Monitoring Checks - Stopped

[Deleted User][Deleted User]
Hi,

I'm running Serverscheck 5.12.0 which over the past few months was running fine...



However yesterday when I came into the office, all the checks had stopped over the weekend.

I rebooted the server and it appeared to return to its working state.





Over night however, we did have a real server failure; but were not notified because (like before) Serverscheck had just stopped running the checks!



I've checked it today (and haven't rebooted it incase you need some logs or me to verify anything) but;



1. The time stamp on the main rule page shows the current time.



2. If I choose a manual 'Test Settings' on each rule, it DOES reply with the correct check details.

The checks that are down do reply with a stauts of down but only on the manual check.



3. The CPU and Pagefile etc on the monitoring server are running at normal thresholds, and there are no excessive processes.



4. The Serverscheck Services are both started.



5. The Monitoring Manager is on the desktop and showing the current time and 'Process watching 6 rules'



6. Its not a IE caching issue. Caching is disabled and even from the server console the rules and alerts are not working.



7. There are no Event Logs stating any problems of Serverscheck issues.

(There are some relating to DCOM connections; but I'm sure are unrelated).



This has happened several time in the past.



Thanks

Comments

  • AdministratorAdministrator
    DCOM is being used by ServersCheck for Windows based checks (see knowledge base) and as a result DCOM issues can not be excluded.



    As for any Windows based computer, it is recommended to periodically reboot the machine.


  • AdministratorAdministrator
    A period reboot can be achieved as follows:



    * Start the Task Scheduler. Under Windows 2000/XP this is located in Start Menu > Programs > Accessories > System Tools.



    * Check that the Task Scheduler is running. You may do this by checking the Advances menu and seeing if it lists 'Stop Using Task Scheduler'. If it is listed, this means the Task Scheduler is running. If it says 'Start Using Task Scheduler' then the Task Scheduler is not running. Click on the option to start it.

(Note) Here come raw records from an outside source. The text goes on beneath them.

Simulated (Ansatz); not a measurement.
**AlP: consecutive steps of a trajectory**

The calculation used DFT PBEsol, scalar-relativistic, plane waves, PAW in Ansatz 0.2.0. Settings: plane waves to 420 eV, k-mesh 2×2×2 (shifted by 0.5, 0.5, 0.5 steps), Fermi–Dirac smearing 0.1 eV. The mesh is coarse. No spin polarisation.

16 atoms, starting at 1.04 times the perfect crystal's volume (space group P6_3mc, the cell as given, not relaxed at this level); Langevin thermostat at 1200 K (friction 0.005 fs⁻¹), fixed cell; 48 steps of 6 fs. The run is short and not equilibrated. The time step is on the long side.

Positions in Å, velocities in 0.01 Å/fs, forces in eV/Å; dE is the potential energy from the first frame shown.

    * Now create a new task by selecting the File menu and then the sub-option New and then the sub-sub-option Scheduled Task. Rename the new task something like Reboot. Double click on the new task



    * First lets set the time. Click on the tab Schedule and select Weekly for 'Schedule Task'. Now select the day and time. Normally a weekend day (Sunday say) and a time at night (say 1am) to ensure no-one is using the system at the time.



    * Now to set what is to run. Click back on the tab Task. Click set password and enter the password you use to log-on to Windows. This will ensure the reboot happens even if you are not logged on at the time.



    * In the field 'Run' you now enter:

    For Windows 2000/XP/2003 Server - SHUTDOWN.EXE -r -f -t 01



    The shutdown utility can be downloaded from following url:

    http://www.serverscheck.net/files/shutdown.zip



    A new service is being developed that will watch the refresh status of checks and if needed restart the service to overcome Windows related issues.
  • [Deleted User][Deleted User]
    Hi,

    Thanks for the reply - however planning a scheduled reboot of our monitoring server doesn't exactly fill me with confidence. :(



    This actual server (and other servers) should be able to run for weeks and months without a reboot. If this software is requiring regular reboots then surely there is an issue with the software or the processes it's running that needs to be resolved.



    Currently the monitoring screen is showing incorrect checks but no notification has indicated to me that the actual monitoring server has a problem.




  • AdministratorAdministrator
    You are telling us that there is an issue with DCOM.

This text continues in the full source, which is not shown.